In post-Apartheid South Africa, I feel that many white, Afrikaans-speaking people need rehabilitation. I, therefore, use my art to explore the past and present to reconcile the privilege of my birth, and the pride and love for my heritage, with being truly South African in our new democracy.
Family photographs are a continuous source of inspiration, as well as conflict, as it is in the family environment that beliefs and attitudes about race, gender and sexuality are fostered and perpetuated.
To illustrate the above, I would like to introduce two of my works: in the painting Sitting Pretty, my grandmother is sitting on a park bench wearing a red sweater with her hands neatly folded in her lap. Her figure is detailed and realistic but the brushstrokes around her are harsh, almost devouring the tiny woman.
The fragility of the woman depicted in the painting represents the ideal for femininity during the Nationalist government years. Women were expected to be well-groomed and put together and to perform the role of submissive wife and full-time mother. It was this “ordentlikheid” (Van Der Westhuizen 2013) that defined femininity but in the same breath gave way to the acceptance of gender discrimination and violence.
In another work titled Volksmoeder/Mother of a Nation, the subject matter (as in the previous work) was taken from my grandmother’s photo album with the baby in the painting is my mother. I drew my inspiration from the desire to explore the family as an institutional source and perpetuation of Afrikaner nationalism during the Apartheid years.
I hint at two thoughts: the first being that the family environment was the foundation for the teaching and internalisation of Apartheid dogmas. The second examines the woman’s role as a mother and the belief that she had only fulfilled her purpose when she bore white children from her breadwinner husband.
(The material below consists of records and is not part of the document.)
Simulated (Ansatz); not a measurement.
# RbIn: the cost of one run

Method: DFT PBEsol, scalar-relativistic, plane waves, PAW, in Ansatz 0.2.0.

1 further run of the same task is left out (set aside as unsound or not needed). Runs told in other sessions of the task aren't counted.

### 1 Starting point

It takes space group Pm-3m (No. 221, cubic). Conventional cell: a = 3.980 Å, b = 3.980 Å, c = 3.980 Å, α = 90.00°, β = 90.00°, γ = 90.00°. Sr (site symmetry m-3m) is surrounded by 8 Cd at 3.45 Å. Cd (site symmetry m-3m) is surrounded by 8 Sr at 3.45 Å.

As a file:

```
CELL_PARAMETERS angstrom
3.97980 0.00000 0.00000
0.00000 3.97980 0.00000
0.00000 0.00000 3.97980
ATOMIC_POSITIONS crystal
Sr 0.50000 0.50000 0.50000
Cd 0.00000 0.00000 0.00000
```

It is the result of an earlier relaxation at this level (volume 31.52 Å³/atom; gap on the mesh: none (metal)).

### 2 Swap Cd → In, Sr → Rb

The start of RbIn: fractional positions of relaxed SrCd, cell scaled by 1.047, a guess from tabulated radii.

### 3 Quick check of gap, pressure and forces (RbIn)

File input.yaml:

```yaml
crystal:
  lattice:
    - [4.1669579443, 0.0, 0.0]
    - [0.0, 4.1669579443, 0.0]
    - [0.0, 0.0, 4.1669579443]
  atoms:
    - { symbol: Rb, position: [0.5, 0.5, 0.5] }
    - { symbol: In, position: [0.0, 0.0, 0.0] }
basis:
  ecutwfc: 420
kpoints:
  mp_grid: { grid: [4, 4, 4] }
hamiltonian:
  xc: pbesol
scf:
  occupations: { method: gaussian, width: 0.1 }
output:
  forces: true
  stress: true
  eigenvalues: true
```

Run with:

In creating these two works not only as a young, Afrikaans-speaking artist but also as daughter and granddaughter, I was left confused with conflicting emotions. I love and admire the women in these works; they have raised me and love me fully. But could they, and could I, move beyond the conditioning of the Apartheid years?
Thus, my art practice is aimed at constructing a new identity by exploring the past and challenge heteropatriarchy and racism in my past and present.